My oldest daughter, the poet, showed me a poem recently that she apparently wrote some time last year. I won’t pretend to understand all of it, but there were a couple of lines that really appealed to me:
Oranges and Jellyfish
My mother always told me
that I should be satisfied
I want my girls to enjoy it shamelessly, she said
to toss their heads back and shake their hair like mermaids,
like storming tulips.
Sprawled in a concrete car park
with you snapping at my nipples
I am shredded,
torn between you and
white beetles crawling down my throat.
I dreamed we were lying on a beach
and all my teeth fell out,
cradled in my palm like glass beads,
a necklace of ivory tears.
You held my head beneath the ocean
and calmly chewed orange segments.
My mother always told me
to be careful.
Some men will want to hurt you, she warned.

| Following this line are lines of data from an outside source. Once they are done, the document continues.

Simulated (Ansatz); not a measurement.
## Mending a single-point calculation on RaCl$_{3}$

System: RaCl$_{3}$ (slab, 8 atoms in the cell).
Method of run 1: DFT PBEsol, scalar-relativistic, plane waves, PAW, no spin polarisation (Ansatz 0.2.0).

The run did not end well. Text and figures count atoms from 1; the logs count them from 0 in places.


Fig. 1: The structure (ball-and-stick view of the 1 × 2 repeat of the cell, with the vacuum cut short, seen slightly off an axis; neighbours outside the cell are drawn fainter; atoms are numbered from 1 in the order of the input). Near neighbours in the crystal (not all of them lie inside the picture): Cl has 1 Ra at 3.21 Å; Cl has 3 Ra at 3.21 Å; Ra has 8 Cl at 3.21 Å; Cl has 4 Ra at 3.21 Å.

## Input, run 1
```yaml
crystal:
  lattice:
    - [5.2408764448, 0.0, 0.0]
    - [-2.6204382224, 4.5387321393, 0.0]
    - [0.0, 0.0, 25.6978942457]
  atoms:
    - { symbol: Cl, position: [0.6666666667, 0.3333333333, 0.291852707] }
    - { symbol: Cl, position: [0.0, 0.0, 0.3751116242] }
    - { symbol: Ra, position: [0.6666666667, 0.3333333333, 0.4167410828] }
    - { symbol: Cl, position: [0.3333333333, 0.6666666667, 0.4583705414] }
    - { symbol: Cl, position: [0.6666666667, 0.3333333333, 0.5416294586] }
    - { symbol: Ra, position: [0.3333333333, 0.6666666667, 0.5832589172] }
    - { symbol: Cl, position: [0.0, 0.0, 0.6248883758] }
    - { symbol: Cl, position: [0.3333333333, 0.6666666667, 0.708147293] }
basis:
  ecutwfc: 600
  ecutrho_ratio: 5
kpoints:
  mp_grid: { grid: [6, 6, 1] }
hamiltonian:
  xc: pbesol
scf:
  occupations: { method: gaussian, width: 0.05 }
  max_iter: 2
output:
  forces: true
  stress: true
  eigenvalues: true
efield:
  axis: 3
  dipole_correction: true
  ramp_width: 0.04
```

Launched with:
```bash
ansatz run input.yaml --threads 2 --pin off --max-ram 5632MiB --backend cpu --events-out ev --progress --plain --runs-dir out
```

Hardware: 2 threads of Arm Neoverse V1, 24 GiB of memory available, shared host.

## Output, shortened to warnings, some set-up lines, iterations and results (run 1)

She wrote about her unborn child
in a magazine with glossy pages.
I could feel jellyfish pulsating
beneath my skin.
I bathed in milk
and they ripped you out of me
like a broken heart bleeding on the carpet,
mopped up the stain with straw
and patterned scarves.
Now I don’t actually remember the conversation where I told my daughters I wanted them to enjoy it shamelessly, but if that’s the message they’ve got from me then I’m more than happy with that. Blimey, what a cool mum am I!